American farm groups were quick to voice opposition to cost-cutting measures proposed in President Barack Obama's $149 billion budget plan for the US Department of Agriculture in fiscal year 2011.
First and foremost were concerns about plans to cut farm subsidies, an issue that producer groups had considered settled—at least for a few more years—when Congress passed the 2008 farm bill.
The USDA budget seeks to cut “wealthy farmers” off from USDA’s direct payment subsidies.
Farmers are now excluded from direct payment subsidies if their non-farm-related adjusted gross income, or AGI, is more than $500,000 or their farm-related AGI is more than $750,000.

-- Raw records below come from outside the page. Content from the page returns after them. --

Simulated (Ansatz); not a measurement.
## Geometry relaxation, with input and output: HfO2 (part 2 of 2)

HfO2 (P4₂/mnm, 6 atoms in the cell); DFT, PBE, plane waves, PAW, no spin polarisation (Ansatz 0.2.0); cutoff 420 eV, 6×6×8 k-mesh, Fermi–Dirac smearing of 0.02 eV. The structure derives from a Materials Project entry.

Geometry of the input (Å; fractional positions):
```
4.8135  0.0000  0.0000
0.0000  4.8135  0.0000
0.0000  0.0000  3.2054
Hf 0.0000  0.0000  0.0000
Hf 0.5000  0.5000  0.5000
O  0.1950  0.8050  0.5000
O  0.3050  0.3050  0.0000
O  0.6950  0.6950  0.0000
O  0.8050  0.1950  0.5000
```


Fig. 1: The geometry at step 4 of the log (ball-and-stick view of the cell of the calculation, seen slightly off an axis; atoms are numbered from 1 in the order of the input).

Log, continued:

The Obama plan would lower those income ceilings by $250,000 in each category.
Lower maximum subsidies
The FY 2011 budget proposal would also prohibit any farmer from collecting more than $30,000 per year in subsidies, down from the current level of $40,000.
National Association of Wheat Growers spokeswoman Melissa George Kessler said the subsidies have already been established by Congress and wheat farmers are counting on them.
The American Soybean Association also railed at the idea of altering the 2008 farm bill. ASA President Rob Joslin insisted: “Cutting the farm safety net to achieve minimal savings would jeopardize an industry that continues to be a key driver for US economic recovery and export growth.”
Cutting crop insurance
And Joslin, as well as National Farmers Union President Roger Johnson, were adamant that the Obama administration went too far with its goal of cutting billions of dollars of spending on subsidies for crop insurance companies.
“The cut in crop insurance at $8 billion over 10 years comes as a disappointment, as crop insurance is part of the vital safety net for farmers and ranchers providing a safe and secure food supply,” Johnson said.
The USDA, in an effort to scale back spending, is now in negotiations with crop insurance companies to overhaul the Federal Crop Insurance Program.
USDA data show government payments to crop insurers have more than doubled in recent years, jumping from $1.8 billion in 2006 to $3.8 billion in 2009 while the total number of policies held by farmers has declined.
“While there may be need for reform in crop insurance administrative payments to companies, any savings should be reinvested to make the program more widely accepted in parts of the country where farmers don’t participate,” ASA’s Joslin said.